Sunday, December 15, 2013

Johannes Vermeer, RIP, December 15, 1675

Believe it or not, there is a connection between the death of Johannes Vermeer and the English Reformation, the topic of this blog! The connection is the relationship between Church and State, always fraught with difficulty, but especially when the State chooses an official church and religion. The artist Johannes Vermeer became a Catholic when he married, and this site notes:

By the time Vermeer's parents were married in 1615, the suppression of the public celebration of the Catholic faith in Delft was complete. But even though national decrees denied Catholics the right to serve public office, many areas of the Netherlands remained solidly Roman Catholic. Despite the hostility, Dutch Catholics continued to worship and educate their children throughout the 17th century. In large cities like Amsterdam, Haarlem and Utrecht, commercial concerns dampened repeated calls for anti-Catholic laws. Although intolerance existed in the United Provinces, on the whole Dutch Catholics enjoyed remarkable freedoms compared with religious minorities elsewhere in early modern Europe. Penal laws against Catholics were occasionally enforced and Catholics were vulnerable to extortion, but things could have been far worse.

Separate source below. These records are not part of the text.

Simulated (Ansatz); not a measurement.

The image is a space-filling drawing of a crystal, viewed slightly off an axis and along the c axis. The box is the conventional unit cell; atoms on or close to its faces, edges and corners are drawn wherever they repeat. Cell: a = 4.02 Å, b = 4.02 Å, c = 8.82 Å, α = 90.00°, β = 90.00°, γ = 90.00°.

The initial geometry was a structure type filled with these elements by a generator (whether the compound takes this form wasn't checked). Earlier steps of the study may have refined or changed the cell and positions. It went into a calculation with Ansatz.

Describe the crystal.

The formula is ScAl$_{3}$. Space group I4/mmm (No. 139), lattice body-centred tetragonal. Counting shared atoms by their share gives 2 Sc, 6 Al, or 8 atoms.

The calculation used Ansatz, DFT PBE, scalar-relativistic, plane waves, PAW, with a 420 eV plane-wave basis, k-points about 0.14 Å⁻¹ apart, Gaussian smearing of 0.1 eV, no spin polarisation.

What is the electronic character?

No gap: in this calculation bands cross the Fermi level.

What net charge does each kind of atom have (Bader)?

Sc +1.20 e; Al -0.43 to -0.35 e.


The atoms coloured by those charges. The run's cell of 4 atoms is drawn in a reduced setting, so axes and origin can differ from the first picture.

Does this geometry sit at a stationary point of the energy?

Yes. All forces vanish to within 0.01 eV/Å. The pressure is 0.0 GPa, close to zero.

Vermeer very probably converted to Catholicism upon his marriage to Catharina Bolnes [in 1653] and there is no sign that his decision had negative repercussions on his career. The most influential painter in Delft and friend of the Vermeer family, Leonaert Bramer as well as the popular painter of Dutch family life, Jan Steen were noted Catholics.


So, like Catholics in England, Catholics in the Netherlands had to worship secretly--that line "things could have been far worse" might indeed be applied to English Catholics during the 17th century. Since this painting dates to 1670-1672, English Catholics were still under the Penal and Recusancy laws that made it an act of treason for a priest to be in England and a felony for a layperson to assist a Catholic priest in any way--although there was a hiatus in the persecution of Catholics during those years of Charles II's reign. It would start up again after the Fire of London and while Titus Oates' nefarious conspiracy of a conspiracy ran its perjurous course.

Catholics in the Netherlands were allowed to worship in schiulkerk, or hidden churches, as long as they kept it quiet.

The Metropolitan Museum of Art in New York City has this Vermeer currently on display. Its description:

One of Vermeer's most unusual pictures, this large canvas was probably commissioned by a Catholic patron. The subject was adopted from a standard handbook of iconography, Cesare Ripa's "Iconologia." Vermeer interpreted Ripa's description of Faith with the "world at her feet" literally, showing a Dutch globe published in 1618. The divine world is suggested by the glass sphere hanging overhead. The painting of the Crucifixion on the wall copies a work by Jacob Jordaens. Among the several Christological symbols, the most prominent are the apple, emblem of the first sin, and the serpent (Satan) crushed by a stone (Christ, the "cornerstone" of the church). Dating from about 1670, the work strikes a balance between abstraction and haunting similitude.

Painted about 1670–72, this picture presents an allegory of Vermeer's adopted religion, and was probably made expressly for a private Catholic patron or for a schuilkerk, a hidden Catholic church. It is unlike any other work by Vermeer, though it shows compositional similarities to The Art of Painting (Kunsthistorisches Museum, Vienna) of about 1666–68. The latter work is also allegorical in subject, but only nominally, as it was intended mainly as a virtuosic display of the artist's abilities. In the MMA canvas, Vermeer shifts his late style towards a more classicist and schematic manner.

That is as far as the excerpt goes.